In the latest of our legal guide series, BCL partner John Binns explores the sorts of considerations that regulated-sector businesses should have when establishing themselves.
Regulations and guidance
The money laundering regulations (‘MLRs’) provide a useful structure for the sorts of considerations that regulated-sector businesses should have when establishing themselves and throughout their commercial life. Starting with the basics of defining what they do and whether the regulations are engaged, they must then undertake a risk assessment (considering the nature of their business and their client base), and design policies, procedures and training with this in mind. They must register and accept the jurisdiction of their supervising agency, including the prospect of enforcement action.
Lest the prospect of all of that seem too daunting, help is at hand from the regulations themselves, and the industry that has grown up around them. The accumulated wisdom of decades of compliance work, painstakingly supervised, monitored and assessed, has resulted in a vast ecosystem of guidance documents from national and international sources.
The MLRs contemplate that relevant businesses will have regard to such guidance, and this will be considered in the event of questions about whether and to what extent they have been compliant. They also require sector-specific guidance to be produced by each supervisor, which in turn must consider the learning of the UK national risk assessment.
Policies, controls, and procedures
The challenge for those setting up in the regulated sector, then, is to identify the guidance documents (and/or their specific sections) that are most useful to them, and to establish robust systems to put them into practice. To a large extent the business can make use of template systems, outsourced services and software that are suitable for their sector.
It will always be important, however, for those in overall control to give proper consideration to the specifics of how the regulations apply to them, and to ensure that it not only appoints a Money Laundering Reporting Officer (‘MLRO’), but ensures that they have appropriate expertise, support and resources to carry out their functions.
Know your customer
While the specifics of the systems to be operated must depend on the business concerned, it is possible to identify in broad terms at least the basics of what will be required. When establishing a new business relationship or considering a one-off transaction, the regulated-sector business must carry out a Know Your Customer (KYC) procedure to establish basic identifying information, including name, address and date of birth for individuals, the ultimate beneficial owners (UBOs) where appropriate, and an account of the nature of the customer’s business, their source of wealth (in general terms), and the source of the specific funds involved.
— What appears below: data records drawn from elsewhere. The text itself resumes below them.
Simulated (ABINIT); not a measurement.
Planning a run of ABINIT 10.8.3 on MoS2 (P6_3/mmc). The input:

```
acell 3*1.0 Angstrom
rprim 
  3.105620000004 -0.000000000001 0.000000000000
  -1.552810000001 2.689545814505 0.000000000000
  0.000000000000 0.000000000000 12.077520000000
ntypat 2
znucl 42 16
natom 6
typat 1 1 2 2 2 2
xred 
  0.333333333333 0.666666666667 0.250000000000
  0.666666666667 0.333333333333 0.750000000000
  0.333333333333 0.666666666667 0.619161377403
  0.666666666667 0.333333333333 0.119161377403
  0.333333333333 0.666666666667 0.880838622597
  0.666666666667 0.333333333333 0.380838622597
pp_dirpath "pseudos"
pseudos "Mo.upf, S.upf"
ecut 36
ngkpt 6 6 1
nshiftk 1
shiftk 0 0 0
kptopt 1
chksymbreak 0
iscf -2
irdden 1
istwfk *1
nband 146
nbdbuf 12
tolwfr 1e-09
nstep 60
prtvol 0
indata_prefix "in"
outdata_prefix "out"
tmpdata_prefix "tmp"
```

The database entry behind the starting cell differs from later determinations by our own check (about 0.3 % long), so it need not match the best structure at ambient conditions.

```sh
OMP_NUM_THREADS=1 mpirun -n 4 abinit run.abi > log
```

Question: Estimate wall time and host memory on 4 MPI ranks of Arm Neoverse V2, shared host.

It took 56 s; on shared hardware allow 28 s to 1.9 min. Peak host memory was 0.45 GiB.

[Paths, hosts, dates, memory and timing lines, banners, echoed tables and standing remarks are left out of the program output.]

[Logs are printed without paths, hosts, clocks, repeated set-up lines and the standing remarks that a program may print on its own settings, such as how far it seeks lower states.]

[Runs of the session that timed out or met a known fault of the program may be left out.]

The process of verifying this information by collecting certified or other copies of documents (including for example passports and recent utility bills) is referred to as Customer Due Diligence (CDD), with any more in-depth process of exploring these questions being referred to as Enhanced Due Diligence (EDD).
Procedures in practice
Once the systems are in place, the imperative is to ensure they are enforced appropriately, as well as kept under review and revised where necessary. The concept of the ‘three lines of defence’ is vital here: the first line represents the ‘coal face’ of the business, whose personnel need to be familiar with its KYC, CDD and EDD systems, and to know when to escalate issues or seek advice; the second line is the MLRO (and any deputies), whose job includes assisting the first line where needed; and the third line is the (in-house or external) audit function, who will monitor the systems’ operation and recommend changes where necessary.
The need for advice
The job of advising a regulated-sector business, then, will either be in establishing or revising their systems, or in assisting the MLRO when specific issues arise that are particularly complex and/or serious. Typically, the questions in the latter scenario will be about whether a SAR should be submitted, what it should say, what consent (if any) is required, and how to deal with the risks of tipping off.
While in many cases the business’ own systems will have led it, quite properly, to a place where external advice is required, there will be some scenarios in which the systems themselves are arguably deficient, necessitating advice from someone other than whoever designed them in the first place.
In addition, the adviser will need to keep in mind any additional obligations arising from the business’ particular sector, including for instance a bank’s duties to and relationship with the FCA, or a lawyer’s professional standards and duties to report to a supervisor such as the Solicitors’ Regulation Authority (SRA) or the Bar Standards Board (BSB).